The Court went on to find that: -
"What, in fact, the modern authorities now make clear is that with or without the intervention of that provision (s.5 of the Interpretation Act 2005) in no case can the process of ascertaining the 'legislative intent' or the 'will of the Oireachtas' be reduced to the reflective rehearsal of the literal meaning of words, or the determination of the plain meaning of an individual section viewed in isolation from either the text of the statute as a whole or the context in which, and purpose for which, it was enacted."
17. In Shillelagh Quarries Limited v An Bord Pleanála [2019] IEHC 479, Barniville J in the High Court was dealing with an application to quash the decision of ABP of 18 May 2017 where it refused to grant leave under s.261A(24)(a) of the 2000 Act to apply for substitute consent. The issue related to the meaning of "commenced operation prior to 1 October 1964" where the applicant submitted once some quarrying was being carried out at the site the subject matter of the application before 1 October 1964 that was the end of the matter. However, the Board was satisfied that the subsequent user should be proportionate to the prior 1 October 1964 user and the Board also rejected the applicant's contention that the provision was a remedial provision which should be interpreted liberally. The applicant's position was grounded on what was said to be the inevitable consequence of giving the words used in sub. 24 their natural and ordinary meaning. ABP sought to interpret the provision in a manner which respects the decision of the CJEU in Case C215/06 and subsequent jurisprudence of the CJEU to the effect that an opportunity to apply for substitute consent does not afford a person the opportunity to circumvent the community rules and that it should remain the exception. Barniville J was satisfied that the Board's view was the correct interpretation and quoted from Sweetman aforesaid where Clarke CJ stated: -
"1.1 The former system of retention permission given for existing developments which had been carried out without an appropriate planning permission was found to be inconsistent with European law.
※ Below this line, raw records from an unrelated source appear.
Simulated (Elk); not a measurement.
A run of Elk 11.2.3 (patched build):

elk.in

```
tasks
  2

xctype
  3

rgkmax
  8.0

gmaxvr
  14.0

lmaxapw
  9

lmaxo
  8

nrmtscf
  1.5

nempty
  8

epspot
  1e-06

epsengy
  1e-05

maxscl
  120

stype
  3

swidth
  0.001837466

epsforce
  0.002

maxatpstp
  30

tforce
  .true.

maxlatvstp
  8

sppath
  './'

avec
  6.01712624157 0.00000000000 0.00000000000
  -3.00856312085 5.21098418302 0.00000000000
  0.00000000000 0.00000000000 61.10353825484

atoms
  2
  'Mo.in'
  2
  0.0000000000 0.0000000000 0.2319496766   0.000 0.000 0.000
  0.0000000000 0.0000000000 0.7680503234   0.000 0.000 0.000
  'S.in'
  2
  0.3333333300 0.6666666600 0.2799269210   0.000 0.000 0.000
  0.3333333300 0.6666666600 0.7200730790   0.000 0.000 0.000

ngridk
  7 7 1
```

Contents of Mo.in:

7.6... Furthermore, the CJEU has held that the previous Irish system of retention permission which, as the court noted, could 'be issued even where no exceptional circumstances are proved' was inconsistent with European law.
7.7 Thus, the validity of any scheme for retrospective consent, such as the substitute consent process at issue on this appeal, must, if it is to be compatible with European law, be such as it does not operate as a facilitation or encouragement to circumvention of Union rules and can only operate in exceptional circumstances."
Barniville J at para. 123 expressed himself satisfied that: -
"The interpretation by the Board is one which better gives effect to the intention of the Oireachtas as that intention can be inferred not only from the subsection at issue itself but from the legislative framework and scheme in which s.261(A)(24) was inserted. ... The relatively limited and highly conditional circumstances in which such opportunities are provided by the legislation (to apply for substitute consent,) as appears from the provisions at part XA ... would in my view be entirely inconsistent with the interpretation advanced by the applicant which would allow the gateway provided to be opened... in circumstances where all that was necessary to be in existence before 01 October 1964 was a quarrying operation of some kind and not such an operation comparable or proportionate to the operation in place at the time of the application. Such an interpretation would run entirely contrary to the intention of the Oireachtas ... my conclusion in this regard is also, of course, heavily influenced by the European dimension and context discussed by the Supreme Court in Sweetman & McTigue."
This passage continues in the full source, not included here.